This paper describes a basic framework for Safety Impact Methodologies (SIM) to estimate potential safety benefits of pre-production advanced Driver Assistance Systems (DAS). A common flow-chart, showing the interaction between data usage, crash scenarios development, model development, testing, data generation, and benefits estimation activities, is used to describe the basic framework. Although the framework applies to all types of evaluation of DAS, this paper focuses on those aspects that support evaluation of pre-production systems.
The paper then describes three approaches to implementing the SIM framework for pre-production systems. Two of these approaches describe effectiveness in terms of reduction in number of crashes with the system active. The third approach describes the effectiveness in terms of fatality and injury reduction, rather than estimating crashes avoided.

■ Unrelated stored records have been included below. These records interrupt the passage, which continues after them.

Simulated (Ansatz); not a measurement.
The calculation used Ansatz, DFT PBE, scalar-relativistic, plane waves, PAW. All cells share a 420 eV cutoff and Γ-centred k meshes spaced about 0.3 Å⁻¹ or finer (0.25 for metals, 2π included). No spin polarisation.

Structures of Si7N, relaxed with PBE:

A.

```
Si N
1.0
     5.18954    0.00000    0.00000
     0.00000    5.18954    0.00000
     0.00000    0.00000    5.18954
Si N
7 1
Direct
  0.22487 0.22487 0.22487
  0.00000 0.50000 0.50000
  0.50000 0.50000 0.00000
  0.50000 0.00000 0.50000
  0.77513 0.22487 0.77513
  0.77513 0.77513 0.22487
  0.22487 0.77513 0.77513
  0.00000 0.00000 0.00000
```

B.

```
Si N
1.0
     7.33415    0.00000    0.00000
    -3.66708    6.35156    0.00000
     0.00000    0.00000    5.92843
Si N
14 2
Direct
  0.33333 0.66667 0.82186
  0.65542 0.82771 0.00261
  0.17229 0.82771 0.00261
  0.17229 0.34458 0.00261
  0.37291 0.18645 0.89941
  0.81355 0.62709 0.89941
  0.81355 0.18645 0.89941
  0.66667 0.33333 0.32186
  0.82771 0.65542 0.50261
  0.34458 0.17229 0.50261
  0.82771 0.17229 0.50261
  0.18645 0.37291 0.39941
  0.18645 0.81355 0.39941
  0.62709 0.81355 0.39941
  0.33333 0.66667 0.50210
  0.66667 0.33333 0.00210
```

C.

The paper concludes with descriptions of how the three approaches are being implemented in the SIMs that are being developed by the four teams participating in NHTSA’s Advanced Crash Avoidance Technology (ACAT) program. The paper also includes brief descriptions of other benefits evaluations as a means of highlighting how the framework accommodates evaluation of production systems and near-production systems as well as pre-production systems.
The framework developed in this paper provides a cornerstone for development of safety impact methodologies for evaluating pre-production driver assistance systems and for comparisons of methodologies that are used to evaluate production and near-production systems.